Early in my programming career most of the databases I worked on have had the luxury of having decent hardware and relatively small data (100s of thousands of rows per table). However, more and more I now find myself working with databases where 10s of millions of records per table is the norm. With smaller databases it is easy to just focus on “how can I store my data with the least amount of effort?”, but as things scale it becomes imperative that you carefully consider the performance implications of what you are asking the computer to do. One thing you can do to take a big step in the right direction is to learn how to select appropriate primary keys.
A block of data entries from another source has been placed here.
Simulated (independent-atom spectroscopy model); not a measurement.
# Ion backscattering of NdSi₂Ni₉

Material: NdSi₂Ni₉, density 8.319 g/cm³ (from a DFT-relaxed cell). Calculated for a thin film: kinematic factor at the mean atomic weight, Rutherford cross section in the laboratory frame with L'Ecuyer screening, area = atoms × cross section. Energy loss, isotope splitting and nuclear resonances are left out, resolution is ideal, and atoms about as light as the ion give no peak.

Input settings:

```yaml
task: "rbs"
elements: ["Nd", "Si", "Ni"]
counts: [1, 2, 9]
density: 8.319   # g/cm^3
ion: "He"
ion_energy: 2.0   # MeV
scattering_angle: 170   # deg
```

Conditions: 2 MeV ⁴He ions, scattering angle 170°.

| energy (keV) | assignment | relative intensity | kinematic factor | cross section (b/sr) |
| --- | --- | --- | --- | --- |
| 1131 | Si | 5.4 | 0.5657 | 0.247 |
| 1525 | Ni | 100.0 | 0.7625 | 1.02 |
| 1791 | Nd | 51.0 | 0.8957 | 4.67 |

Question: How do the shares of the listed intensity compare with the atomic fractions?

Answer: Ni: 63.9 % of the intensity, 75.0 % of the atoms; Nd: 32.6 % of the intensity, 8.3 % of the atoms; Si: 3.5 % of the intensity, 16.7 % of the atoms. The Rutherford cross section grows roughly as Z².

Primary key selection is important for a couple of reasons. First, almost every table will have one, and almost every mildly complex query will need to include it for joins, so knowing how to select one is a win that keeps on winning. Secondly, the primary key dictates access patterns, and how an application can go about creating new records. I think most people who have worked with databases are well aware of the first point, but I’m willing to bet even many DBAs are less familiar with the second one. Luckily, I will be discussing both.
Natural vs Surrogate Keys
The first choice you need to make when selecting a primary key is whether to use a natural or surrogate key.
Natural Keys
A natural key is one in which one or more existing fields within a record are also used to identify the record. For instance, if I identify a person by social security number, or by first and last name, or a building by address, or an airport by it’s abbreviated name (IATA code), or an order line by order number and order line number. Natural keys were much more common in older databases because they do not require persisting additional data, but they come with a major drawback; almost everything you think is a natural key is not. What do I mean by this? Well, if you were paying attention to my examples above you might have realized that none of them is necessarily a natural key. Social security numbers and addresses can be reassigned. IATA codes can be reassigned, or in theory an airport could have the code assigned to it changed. First and last name combinations are even worse since they are often not even unique at a point in time. The only example I gave that might be a natural key is order and order line number, but it depends on your business logic. Can the business reuse an order number when it rolls over? Will it ever roll over? Is it possible to have two order lines with the same line number (an example would be soft deleting lines)? If you can’t say with certainty that two records will never exist with the same identifier, or that an identifier would never change, then that identifier can’t be used as a natural key. Things get a bit muddier if you do not keep a history of the data and thus you *technically* can reuse a primary key at two different points in time. However, except where you must legally purge the history you can generally assume this will not be the case. Plus, even when you delete the record from the database, have you deleted it anywhere else it may still exist (a cached web page for instance, or an excel export, or even in the minds of the system operators)?
Surrogate Keys
OK, so if not a natural key, then what? This is where a surrogate key comes in. Instead of trying to identify a set of fields will represent a unique identifier now and until the end of time, we make one up. It is much easier to guarantee that a key will always be unique and will never change if it only exists as an identifier and nothing else. This is why you see a lot of primary keys that are integers, GUIDs, or a string value that is never displayed outside the database. For the cost of some extra storage and potentially needing to pull more fields into your queries you gain the advantage of having strong primary keys. In fact, some of the best natural keys I have seen are ones which include the surrogate key of a parent record. For instance, depending on your business rules you may be able to say with certainty that an order line number will always be unique within an order. Given that, if the order has a surrogate key, an order line can use a natural key of the order key and line number. Surrogate keys are almost a no fail way to identify records, and are quite common in business applications.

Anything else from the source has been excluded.